This is how Willy Brandt described the situation many years later in his memoirs: "As I stood on the edge of the Germany's historical abyss, feeling the burden of millions of murders, I did what people do when words fail."

Without directly mentioning his spontaneous act on that day, he said, "We must look to the future and recognize morals as a political force. We must break the cycle of injustice."

The next day, the "Frankfurter Allgemeine Zeitung" wrote, "He must have felt a pervasive feeling of guilt and there was no other German attending who did not feel the same."

There was no doubt about it, Willy Brandt surprised everyone. Communist politicians in Poland at the time were astonished by the brief gesture. Polish intellectuals, however, have highly revered Willy Brandt ever since.

The National Socialists penned up over a half a million Jews in the Ghetto. The SS mercilessly struck down the insurrection of April 1943. There were hardly any survivors.

But Brandt's kneeling in front of the monument in remembrance of the victims also brought made him a target for hostility. "There was no lack of derisive or dim-witted questions about whether or not the gesture was exaggerated," said Brandt in retrospect.

He even became an object of hatred to part of the population and he received many anonymous letters from people saying that they'd like to see him hanged or they'd like to pinion him against a wall. According to opinion polls in Germany at the time, the majority of Germans felt that his humility was exaggerated.

In retrospect, history supported Brandt. Many people no longer think that the fall of the Iron Curtain began with the Polish union Solidarity or the fall the Berlin Wall. Poland's first ambassador to the reunified Germany, Janusz Reiter, expresses the utmost respect for Willy Brandt's deed without mentioning his name.

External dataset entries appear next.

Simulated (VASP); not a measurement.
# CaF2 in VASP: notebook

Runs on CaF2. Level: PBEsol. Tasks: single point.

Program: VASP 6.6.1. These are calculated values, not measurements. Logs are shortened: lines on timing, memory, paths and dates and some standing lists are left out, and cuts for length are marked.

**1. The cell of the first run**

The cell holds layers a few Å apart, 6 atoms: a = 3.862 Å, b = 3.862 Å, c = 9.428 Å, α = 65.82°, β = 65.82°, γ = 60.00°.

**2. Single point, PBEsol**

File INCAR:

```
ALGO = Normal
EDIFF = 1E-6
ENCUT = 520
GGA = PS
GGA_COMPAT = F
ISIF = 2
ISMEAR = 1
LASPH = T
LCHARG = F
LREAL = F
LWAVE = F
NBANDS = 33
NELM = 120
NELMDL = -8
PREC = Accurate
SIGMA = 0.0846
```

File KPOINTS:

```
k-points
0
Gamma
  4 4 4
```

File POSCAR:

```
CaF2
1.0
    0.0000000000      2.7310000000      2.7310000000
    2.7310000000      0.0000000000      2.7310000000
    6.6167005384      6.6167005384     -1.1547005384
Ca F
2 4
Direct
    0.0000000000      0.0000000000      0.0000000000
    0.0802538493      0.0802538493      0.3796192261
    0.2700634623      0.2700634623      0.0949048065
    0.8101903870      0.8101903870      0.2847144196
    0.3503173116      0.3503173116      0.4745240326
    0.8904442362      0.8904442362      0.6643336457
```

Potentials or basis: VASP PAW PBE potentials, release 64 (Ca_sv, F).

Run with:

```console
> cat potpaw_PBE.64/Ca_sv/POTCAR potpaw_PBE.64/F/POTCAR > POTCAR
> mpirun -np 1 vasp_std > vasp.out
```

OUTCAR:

"We have a strong tendency to view the year 1989 as the beginning of European development, basically, the beginning of our new political era. It's true that this is the turning point in Europe. If you open your eyes wider, the year 1970 was the turning point in Polish-German relations in the political sense."

Brandt's trip to Warsaw was a turning point in German-Polish relations. Poland's party leader, Gomulka, and prime minister Cyrankiewicz signed the so-called Warsaw Treaty with Germany. The Moscow treaty was also signed in August that same year so the normalization of relations to the Soviet Union was about the begin. At the same time, Bonn recognized the Western Polish border, the line along the rivers Oder and Neisse, according to international law. It was a slap in the face to millions of displaced Germans who had left the former eastern regions.

"Traitors of the home country" was one of the most harmless names he was given by his opponents. And finally, bitter disputes over eastern European policy took place in German parliament between Brandt's Social Democrats, his coalition partner, the Liberal Democrats and the opposition CDU/CSU.

He survived the eastern European policy that he himself established, even though the opposition held a vote of no confidence against him. His fall from grace came years later because of an espionage affair which was not his fault. But episode didn't harm his popularity, and he even had an opera written for him. John Dew, initiator of the project "Der Kniefall von Warschau" stated, "I wanted to create a type of monument for a key figure in the post World War Two era, to show Brandt's despair, depression and his helplessness. But the man had a vision and this vision helped defeat the Cold War."